Prince Charles :-) Actually there were six of
these goats in a pen next to the trail. I could
not resist the opportunity to snap a picture.
By the way Prince Charles is a goat!
Princess Diana's wedding dress
24 ft train















On the way back home, we became aware of Princess Diana dress exhibit at the Putman Museum in Davenport Iowa. Since it was on our the way home and I was tired from driving in the rain. Diana, A Celebration is an exhibition that includes 150 objects, ranging from Princess Diana's royal wedding gown and 28 of her designer dresses to family heirlooms, personal mementos, paintings and rare home movies and photographs. I was struck by the 24 foot wedding gown train, the lack of wear on the heal of her wedding shoes and the hundreds if not thousands of bound volumes convalescences. It was quite moving to hear Elton John singing in the background Candle in the Wind.

Tuesday, November 5, 2013

Seg #32 Gandy Dancer Trail Danbury to St. Croix Falls, WI


Seg #32 Gandy Dancer Trail; Drury, WI - St. Croix Falls WI 10/13/13

Start
Danbury, WI
46.00861-92.36715
NS miles 42.3
End
St. Croix Falls WI
45.40039-92.6288
Trl lgth 48.7 Ridemi51.2
RideTm hr  5:56
AVS   8.5
MXS mph 18.2
DST  51.2
Temp 46-54
Kcal 4123

 The fourth and final ride for this trip was to drive from Milaca, MN, where I “crashed and burned" the night before, to St. Croix Falls, WI. While loading the car at the motel, I observed the windshield clouded with rain. Whoops!  This water would not wipe off. It was it was a layer of ice! I wish I had been running the car and heater while getting organized and loading the car. It took twenty minutes to defrost the windows before I could head off to St. Croix Falls.   Even though it was still thirty degrees at 7 a.m., it had stopped raining and the sun was exposing a cloud-free eastern sky---makings of a nice day. It took a little over an hour to get to St. Croix Falls.

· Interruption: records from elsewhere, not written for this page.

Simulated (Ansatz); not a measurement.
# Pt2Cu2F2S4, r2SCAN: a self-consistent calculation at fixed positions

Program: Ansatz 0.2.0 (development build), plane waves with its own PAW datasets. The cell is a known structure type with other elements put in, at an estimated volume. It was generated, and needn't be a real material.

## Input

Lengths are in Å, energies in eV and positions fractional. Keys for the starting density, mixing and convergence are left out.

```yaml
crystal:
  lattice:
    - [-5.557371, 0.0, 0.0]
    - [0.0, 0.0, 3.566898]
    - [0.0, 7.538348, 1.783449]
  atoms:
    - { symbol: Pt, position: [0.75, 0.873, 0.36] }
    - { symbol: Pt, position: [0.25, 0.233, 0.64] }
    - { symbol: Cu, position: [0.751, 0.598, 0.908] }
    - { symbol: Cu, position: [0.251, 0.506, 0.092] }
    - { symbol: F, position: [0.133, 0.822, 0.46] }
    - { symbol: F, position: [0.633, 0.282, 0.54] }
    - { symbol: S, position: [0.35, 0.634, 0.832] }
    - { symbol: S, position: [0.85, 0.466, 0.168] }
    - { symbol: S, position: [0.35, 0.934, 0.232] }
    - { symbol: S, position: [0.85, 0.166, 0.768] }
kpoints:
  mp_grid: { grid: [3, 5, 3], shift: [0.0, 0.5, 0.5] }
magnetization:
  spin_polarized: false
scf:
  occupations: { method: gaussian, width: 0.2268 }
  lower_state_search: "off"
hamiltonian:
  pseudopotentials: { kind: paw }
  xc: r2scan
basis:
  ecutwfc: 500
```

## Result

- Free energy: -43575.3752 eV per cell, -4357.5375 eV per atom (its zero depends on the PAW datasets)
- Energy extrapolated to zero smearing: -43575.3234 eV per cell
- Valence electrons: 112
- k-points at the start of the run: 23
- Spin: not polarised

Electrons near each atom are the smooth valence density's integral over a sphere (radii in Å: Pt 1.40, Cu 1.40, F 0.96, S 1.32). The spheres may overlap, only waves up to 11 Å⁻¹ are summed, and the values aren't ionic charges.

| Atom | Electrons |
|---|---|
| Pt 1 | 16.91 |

Before I headed from home to the North Country, I attempted to arrange a cab to take me to the end of Gandy Dancer Trail. There was no way I was going to ride more than fifty miles after already riding 130 miles the previous two days. Either I would need to get lucky and find a cab or I was heading home, short of my goal. I called a cab that I had been turned down a few days before and as luck would have it, they changed their mind and hauled me Danbury. The driver was a hefty, tobacco chewing babe and her side-kick, an even heftier swashbuckler.  I wasn’t in conversational mode but I did my best to chime in to concept of how much better it would be if Mr. Hefty ran the football program at a local high school. As we lumbered along, I wondered if the van might lift off the road due to a hot air equivalent of ten behemoth balloons.

A good thing about the cab ride was I was getting a fifty mile ride that allowed me to complete my goal. I didn’t have the time or energy to ride fifty miles out and another fifty back so the cab ride was a must. Another advantage of the cab ride was spotting a majestic bird along the road. Just twenty miles up the highway, about forty feet off the road, I was lucky to get a mental photograph of a huge bald eagle foraging with a flock of turkey buzzards. Turkey buzzards are big birds, but up against an eagle, especially this eagle; these buzzards looked like sparrows competing with wild turkeys at my backyard bird feeder. If only I had seen the eagle soon enough to snap a picture---what an awesome picture that would have been.  The cab got me to Danbury around 10:30.


At Danbury,WI ready to head down the Gandy Dancer
Trial to my car after a cab ride from St. Croix Falls

I pulled my bike out of the SUV and jumped aboard in search of the trailhead. It was a bit nippy with temps in the mid forties. But, with "more often than not" sunshine, I had enough apparel to be comfortable and work-up a slight sweat.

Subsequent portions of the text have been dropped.